Discover the Power of your Own, Everyday Wisdom (Mandala Colour-Journalling: Part 1)
If you continue to think
like you've always thought,
you'll continue to get
what you've always got.
Is it Enough?
Colorado Springs Gazette Telegraph, 1983
One of the best ways to "think differently" is by engaging in a self-reflective practice such as journalling, which allows you to deliberately tap into your own wisdom. And what is the best way to facilitate the journalling process? Colouring mandalas, of course! I call this wonderful process, Mandala Colour-Journalling.
Whether you use scatter-mapping to reduce stress or journal in another of the infinite number of other ways to focus on different goals, colouring and journalling work easily together and act synergistically. While other relaxing activities such as walking, baking, gardening or bathing can be reflective and combined with journalling too of course, stopping to write is cumbersome and interrupts the flow, whereas colouring is ideal because it actually enhances the writing flow. With a pen, pencil or marker already in hand, it's easy to go back and forth between colouring and journalling. You can write words and thoughts and sentences on the page as you think of them; and then colour on the same page during the pauses as other thoughts take their time to emerge.
Colouring also encourages the use of colour in the writing of the words themselves, and can open the door to visual journalling or doodle journalling, leading to a more free, expansive and imaginative mental space.

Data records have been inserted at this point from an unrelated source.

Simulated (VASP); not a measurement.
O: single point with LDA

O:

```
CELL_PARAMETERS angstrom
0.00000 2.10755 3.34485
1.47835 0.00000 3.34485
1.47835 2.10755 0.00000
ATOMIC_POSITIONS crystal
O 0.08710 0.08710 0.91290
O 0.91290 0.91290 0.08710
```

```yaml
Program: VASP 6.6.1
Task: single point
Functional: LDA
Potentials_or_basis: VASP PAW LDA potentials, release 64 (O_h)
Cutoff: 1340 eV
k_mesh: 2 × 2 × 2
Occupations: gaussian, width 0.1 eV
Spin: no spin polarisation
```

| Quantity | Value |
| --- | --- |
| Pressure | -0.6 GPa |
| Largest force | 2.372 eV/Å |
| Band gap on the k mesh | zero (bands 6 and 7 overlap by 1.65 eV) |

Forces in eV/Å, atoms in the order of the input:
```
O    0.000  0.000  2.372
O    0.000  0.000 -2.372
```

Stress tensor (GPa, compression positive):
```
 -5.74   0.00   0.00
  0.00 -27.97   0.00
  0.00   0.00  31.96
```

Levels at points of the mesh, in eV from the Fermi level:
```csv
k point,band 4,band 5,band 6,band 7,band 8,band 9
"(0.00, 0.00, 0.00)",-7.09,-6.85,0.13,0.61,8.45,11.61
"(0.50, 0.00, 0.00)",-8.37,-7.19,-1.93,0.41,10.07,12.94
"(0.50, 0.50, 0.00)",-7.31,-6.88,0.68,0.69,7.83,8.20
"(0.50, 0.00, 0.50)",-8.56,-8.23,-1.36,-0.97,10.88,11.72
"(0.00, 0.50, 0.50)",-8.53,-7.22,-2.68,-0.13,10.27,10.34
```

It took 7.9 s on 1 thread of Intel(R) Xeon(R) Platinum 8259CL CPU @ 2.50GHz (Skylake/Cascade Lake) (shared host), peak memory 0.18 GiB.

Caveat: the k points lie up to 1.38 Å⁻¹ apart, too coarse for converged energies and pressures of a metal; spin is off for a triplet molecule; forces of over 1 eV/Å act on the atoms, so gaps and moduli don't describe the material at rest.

Colouring also makes a great "warm-up exercise" and (if you have ever had writer's block) means you never have to "face the terror of a white page" because there is always something inviting on the sheet to help you get started. In more structured or guided journaling it's even easier because you can just follow the prompts.
A Self-Reflective Practice to Reduce Stress
Colouring alone may be calming and soothing and ease your brain state into a more settled place, but adding words and thinking elevate this practice to a new level– into the realm of a self-reflective exercise. It's a way of literally "getting on the same page with yourself," and is one reason that journalling has been referred to as the mirror of the soul. It becomes a way to interact with the wisest part of yourself in a conscious, word-ful way. And combining colouring with journalling can help you go deeper into self-reflection than either, alone, as the colouring break provides space and repose for your brain to process what you've been putting on the page.
One other benefit of colour-journalling is that it helps to get your thoughts out of your head. It becomes a way to let go of anxious energy and provides a place to put your mental chatter. The paper can hold your circling thoughts for you as you release them onto the page in a concrete way. In fact, just a few minutes of colour-journalling could save you from a whole evening of rumbling ruminations!
Thinking Differently - Shifting out of Automatic Pilot
As we reflect on our experiences, the self-discovery process can be approached in infinite ways, from free-form scatter-mapping on a blank page to completely self-directed writing on lined pages, to very structured exercises with fill-in-the-blanks "sentence stems" (such as my Mandala Journal Cards.) Whatever your preferred method, journalling gives you the space to be frank with yourself, to examine your past, as well as preview a desired future.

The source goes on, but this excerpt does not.